To demonstrate the issue, I have created a toy application. This runs on macOS. The code that almost works is in Icon4. Each component in the model comes with a structure that defines closures to implement the code required for TCA:

protocol Icon4State {
    var icon: Icon4 { get }
}

protocol Icon4Action {

}

struct Icon4Type {
    let makeInitialState: (Icon4) -> any Icon4State
    let view: (StoreOf<Icon4Reducer>,
               @escaping (Icon4Reducer.State) -> Icon4State,
               @escaping (Icon4Action) -> Icon4Reducer.Action) -> AnyView
}

and each specific implementation supplies those closures, for example:

extension Icon4Pict {
    private static var _iconType = Icon4Type(
        makeInitialState: { Pict4Reducer.State(icon: $0) },
        view: { store, childState, parentAction in
            return AnyView(
                Pict4View(
                    store: store.scope(
                        state: { state in childState(state) as! Pict4Reducer.State },
                        action: parentAction as (Pict4Reducer.Action) -> Icon4Reducer.Action // 'scope(state:action:)' is deprecated
                    )
                )
            )
        }
    )
}

For simplicity we can type-erase the State and Action:

struct AnyIcon4State {
    var state: any Icon4State

    func view(store: StoreOf<Icon4Reducer>) -> AnyView {
        state.icon.view(store: store)
    }
}

struct AnyIcon4Action {
    var wrapped: any Icon4Action
}

And then we can handle all variants with

@Reducer
struct Icon4Reducer {

    @ObservableState
    struct State {
        var child: AnyIcon4State
    }

    @CasePathable
    enum Action {
        case iconClicked(Icon4)
        case child(any Icon4Action)
    }

    var body: some ReducerOf<Self> {
        Reduce { state, action in
            switch action {
            case .iconClicked(let icon4):
                state.child = AnyIcon4State(state: icon4.makeInitialState())
                return .none
            case .child:
                // TODO: Invoke the child reducer with Icon4State and Icon4Action
                return .none
            }
        }
    }
}

and this code almost works. It should be noted that using the scope with closures receives a warning

'scope(state:action:)' is deprecated: Pass 'state' a key path to child state and 'action' a case key path to child action, instead. For more information see the following migration guide: https://swiftpackageindex.com/pointfreeco/swift-composable-architecture/main/documentation/composablearchitecture/migratingto1.5#Store-scoping-with-key-paths

The issue I've encountered is that that closure also crashes when changing the state, because the forced cast in the closure is casting the new state, which is not the same as the old state.
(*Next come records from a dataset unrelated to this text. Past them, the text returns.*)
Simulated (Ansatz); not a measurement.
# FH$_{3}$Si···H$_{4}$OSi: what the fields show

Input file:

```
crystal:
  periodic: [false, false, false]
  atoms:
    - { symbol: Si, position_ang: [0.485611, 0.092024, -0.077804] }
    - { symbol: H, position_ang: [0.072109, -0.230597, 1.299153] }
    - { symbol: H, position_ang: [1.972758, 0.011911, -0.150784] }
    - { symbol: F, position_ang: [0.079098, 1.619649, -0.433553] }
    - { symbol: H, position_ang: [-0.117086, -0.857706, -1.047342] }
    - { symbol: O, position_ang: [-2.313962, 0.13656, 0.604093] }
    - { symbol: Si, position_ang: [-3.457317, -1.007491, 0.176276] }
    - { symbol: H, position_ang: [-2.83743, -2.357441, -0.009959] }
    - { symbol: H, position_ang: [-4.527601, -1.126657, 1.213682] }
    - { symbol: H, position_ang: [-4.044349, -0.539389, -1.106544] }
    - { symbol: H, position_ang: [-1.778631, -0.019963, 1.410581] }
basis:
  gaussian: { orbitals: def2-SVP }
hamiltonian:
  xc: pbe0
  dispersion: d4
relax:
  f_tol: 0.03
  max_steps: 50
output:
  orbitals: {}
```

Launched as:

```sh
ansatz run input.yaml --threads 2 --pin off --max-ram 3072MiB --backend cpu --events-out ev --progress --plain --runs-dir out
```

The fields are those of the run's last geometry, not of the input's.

Looking into the TCA source code, I noticed that when using IfLetCore, the previous state is always cached, and if the state is of the wrong type, the cached state is used. So I modified ScopedCore to do the same, and changed the state closure in the scope to return an optional state, returning nil when the child state is of the wrong type. This variation can be seen in Icon5, and it all works as expected.

Well, that's a solution, but I don't think we should always be caching the previous state in ScopedCore. So I added a new scope with closures, where the state closure returns an optional state, and implemented it in a new class OptionalClosureScopedCore. I have created a PR, but I still have some questions about my implementation:

1. I'm not sure why the closure form of the func scope is deprecated. I have not been able to create a keyPath that works in this scenario. Can anyone offer suggestions?
2. My initial implementation was receiving a run-time warning about this deprecation. I silenced the warning by defining canStoreCacheChildren to be true. Is this legit?
3. Is there a better way to handle this?

[stephencelis]

Hey @larryatkin,

Thanks for taking the time to dig into the problem and propose a solution. This seems to be a tricky situation, so let me start with some context:

I'm not sure why the closure form of the func scope is deprecated. I have not been able to create a keyPath that works in this scenario. Can anyone offer suggestions?

Early versions of TCA did not have stable store identity: every time you scoped a store it would create a brand new object and set up a subscription with the parent store to synchronize. Over time, TCA evolved to keep child stores around in the parent, but we needed a stable, hashable way of identifying a store. Closures are not hashable and so we cannot compute a stable key for which the child can live.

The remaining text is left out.